Disconnected

Romeo and Juliet would have made out just fine if they’d only had a pair of iPhones between ‘em.
“Yo, Julie, what’s up?”
“You are totally not going to believe this, but I’ve got this poison that’ll make it look like I’m dead. So don’t like freak out and kill yourself or anything when you see me, because that would just totally blow.”
I don’t know that we’d be fine had the kids been connected, but they would have made out a tad better.
Thinking about this not because I seek to undermine all the tragedy in that Shake-scene, but because I’ve been thinking about a current tragedy-in-the-works: the tragedy of a generation of students growing up to think that school has nothing to do with real life.

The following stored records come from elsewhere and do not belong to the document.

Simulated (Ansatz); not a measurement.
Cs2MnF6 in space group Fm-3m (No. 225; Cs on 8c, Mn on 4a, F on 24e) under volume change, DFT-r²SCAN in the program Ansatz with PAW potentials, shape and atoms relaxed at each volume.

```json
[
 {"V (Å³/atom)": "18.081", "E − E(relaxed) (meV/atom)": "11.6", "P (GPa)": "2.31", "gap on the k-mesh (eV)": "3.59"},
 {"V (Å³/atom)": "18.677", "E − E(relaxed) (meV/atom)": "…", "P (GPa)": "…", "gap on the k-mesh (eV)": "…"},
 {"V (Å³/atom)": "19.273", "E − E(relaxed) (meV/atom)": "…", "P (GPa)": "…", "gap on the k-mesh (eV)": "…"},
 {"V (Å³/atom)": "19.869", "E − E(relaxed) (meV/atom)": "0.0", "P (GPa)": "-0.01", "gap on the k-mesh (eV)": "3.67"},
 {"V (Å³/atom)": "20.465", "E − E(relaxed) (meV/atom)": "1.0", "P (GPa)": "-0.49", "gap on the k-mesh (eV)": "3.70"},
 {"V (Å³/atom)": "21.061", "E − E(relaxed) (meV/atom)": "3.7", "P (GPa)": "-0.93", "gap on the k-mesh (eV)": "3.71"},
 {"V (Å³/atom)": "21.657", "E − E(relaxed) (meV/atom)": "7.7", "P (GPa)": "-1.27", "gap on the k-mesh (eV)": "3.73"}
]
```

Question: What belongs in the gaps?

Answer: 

Heard a few weeks back from a colleague at a big public high school in what I’ll leave as an undisclosed district. At the recent National Educational Computing Conference in Washington, DC, a bigwig from that district was getting an award having to do with being a pioneer in educational technology. The irony I gleamed as I watched all this go down was that the teacher a few weeks back had confided to me that students in his high school weren’t even allowed to use email.
That’s a disconnect: accepting awards for ed tech leadership whilst your students aren’t trusted enough to use email in school.
Heard from another teacher a while back about the great things her students were doing combining text and video with social media. And then, suddenly, YouTube was blocked. Totally off limits in school. Well, YouTube and Twitter and various social bookmarking sites and most blogs and etc… and she wasn’t the only one. I hear this time and time and time again.
That’s a disconnect: Time magazine says Twitter is changing the world, yet we’re afraid of letting our students use it. Wouldn’t want our kids to change the world, you know. There are bubble tests to study for.
Heard from a high school student a ways back. Said in his career at a 1:1 computing school, only two teachers ever brought social media into the classroom. He said he asked the tech guy what Web 2.0 meant and the tech guy didn’t know.
That’s a disconnect: We’re wasting valuable education dollars on obsolete technologies whilst a paradigm shift towards open source and shared social media is happening all around us.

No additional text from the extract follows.